During the remainder of the cross-examination the state repeatedly questioned the defendant about his failure to “come forward” to inform the police about his knowledge of the murder, but these questions clearly focused upon the period prior to March 4,1981, when the defendant surrendered himself to the New Haven police, except in two instances:

“Q. Did you do one thing to clear your name right after you found out about this?

“A. No, I didn’t.

“Q. In all of January?

“A, No, sir, I didn’t.

“Q. In all of February?

“A. No, sir, I didn’t.

“Q. March first?

“A. No, sir.

“Q. Second?

“A. No, sir.

“Q. Third?

“A. No, sir.

“Q. And this is the first time you’ve told this story? [Emphasis added.]

“A. Yes, sir.

*530“Q. And there was nothing you ever did to clear your name right from the moment you heard the accusations against you to the moment that you surrender to the day you testified? [Emphasis added.]

“A. When you say ‘heard the accusations against me,’ I don’t understand that.
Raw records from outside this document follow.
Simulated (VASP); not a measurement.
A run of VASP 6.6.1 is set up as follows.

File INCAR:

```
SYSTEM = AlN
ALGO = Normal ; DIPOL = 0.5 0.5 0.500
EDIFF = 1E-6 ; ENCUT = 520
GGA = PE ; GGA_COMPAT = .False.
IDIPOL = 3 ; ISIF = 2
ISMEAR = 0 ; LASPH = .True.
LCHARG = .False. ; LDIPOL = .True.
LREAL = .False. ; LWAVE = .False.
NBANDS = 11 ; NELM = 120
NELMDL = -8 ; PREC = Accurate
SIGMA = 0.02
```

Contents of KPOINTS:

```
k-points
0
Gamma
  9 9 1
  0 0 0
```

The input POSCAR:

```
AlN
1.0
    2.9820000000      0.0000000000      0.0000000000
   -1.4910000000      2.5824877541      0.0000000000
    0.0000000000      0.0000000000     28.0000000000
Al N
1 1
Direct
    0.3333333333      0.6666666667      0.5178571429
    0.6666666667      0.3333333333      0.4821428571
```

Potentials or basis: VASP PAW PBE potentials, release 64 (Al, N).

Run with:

“Q. You didn’t know that you had been accused in this case?

“A. Oh, yes.

“Q. When did you first learn that?

“A. When I was in North Carolina.

“Q. And, of course, you called and said to the sheriff, ‘Hey, I’ve got some information that I want to get to the New Haven Police?’

“A. No, sir, I didn’t.

“Q. You called the New Haven Police and said, ‘I’d like to talk to you guys?’

“A. No, sir, I didn’t.

“Q. You called the State’s Attorneys Office and said, ‘I’d like to talk to you?’

“A. No.

“Q. You called the Public Defenders Office and said, ‘I’ve got some information that I think will clear me?’

“A. No, sir, I didn’t.”

At no time did defense counsel object to any of the questions that related to the defendant’s failure to make a statement to the police after he submitted himself to their custody. The defendant explained simply that he was following the advice of counsel. Though these inquiries were objectionable under the principles of State v. Ferrone, supra, the absence of a seasonable *531objection and exception precludes reliance upon them in this appeal. Practice Book § 288. The defendant claims, however, that the questions about his postarrest silence violated his constitutional rights as delineated in Doyle v. Ohio, supra, and that he thus is entitled to review pursuant to State v. Evans, supra. We have held Doyle violations reviewable under Evans. State v. Morrill, 197 Conn. 507, 536, 498 A.2d 76 (1985); State v. Zeko, 177 Conn. 545, 553, 418 A.2d 917 (1979).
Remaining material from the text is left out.